You know, I had a couple laughs at the reasons why binary db's are 
bigger, had a few REAL LARGE ones in fact...

Eventually, I assumed somebody would give the -real- reason, but I guess 
everybody who's clueful enough to know thought the same thing, so I drew 
the lucky straw....

------ PAY ATTENTION:

LPMOO binary databases are so significantly higher then the standard MOO 
database for two -PRIMARY- reasons, there are others:

  1) The LPMOO has to store original MOO source code -and- the 
     LPC translated equivalent. Remember folks, LPMOO is not a native 
     interpreter like MOO, it compiles it to the native LPC language and 
     then interpretes -that-, it needs to keep the original MOO source 
     around so you can edit it, list it.. etc..

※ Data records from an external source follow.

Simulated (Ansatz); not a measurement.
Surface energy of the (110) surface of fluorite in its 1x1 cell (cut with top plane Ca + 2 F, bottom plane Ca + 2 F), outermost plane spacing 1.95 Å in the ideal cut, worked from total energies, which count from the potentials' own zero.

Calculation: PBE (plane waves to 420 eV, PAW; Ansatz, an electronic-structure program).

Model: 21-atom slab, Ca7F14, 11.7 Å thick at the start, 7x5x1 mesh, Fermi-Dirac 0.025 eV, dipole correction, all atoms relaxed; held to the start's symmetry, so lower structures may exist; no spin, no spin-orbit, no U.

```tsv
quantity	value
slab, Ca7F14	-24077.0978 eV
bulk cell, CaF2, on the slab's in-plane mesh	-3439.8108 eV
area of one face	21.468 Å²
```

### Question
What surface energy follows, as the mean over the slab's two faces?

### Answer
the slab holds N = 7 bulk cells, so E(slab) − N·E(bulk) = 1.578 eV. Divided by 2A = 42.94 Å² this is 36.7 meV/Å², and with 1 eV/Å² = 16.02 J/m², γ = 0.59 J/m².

  2) There is overhead in LPMOO itself. Again, LPMOO is not `native', 
     there is significant overhead in the database to provide the 
     functionality of the conversion from MOO to DGD itself. All MOO 
     builtins have to be reimplemented

----------

Ok, for some reason I assumed this was all in the LPMOO docs, so I was 
getting huffy cuz people weren't looking, but I wasn't able to find it 
myself, still, some of the answers were outright incredibly wrong.

Oh, and (on an ASCII based system) an A is saved as decimal 65 regardless 
of if it is saved in a text file or a binary database. In fact, that's 
kind of a silly distinction as the OS couldn't care less. `Text' files 
are just binary files using only a subset of characters, with \n 
(newlines) spread usefully thruout the document.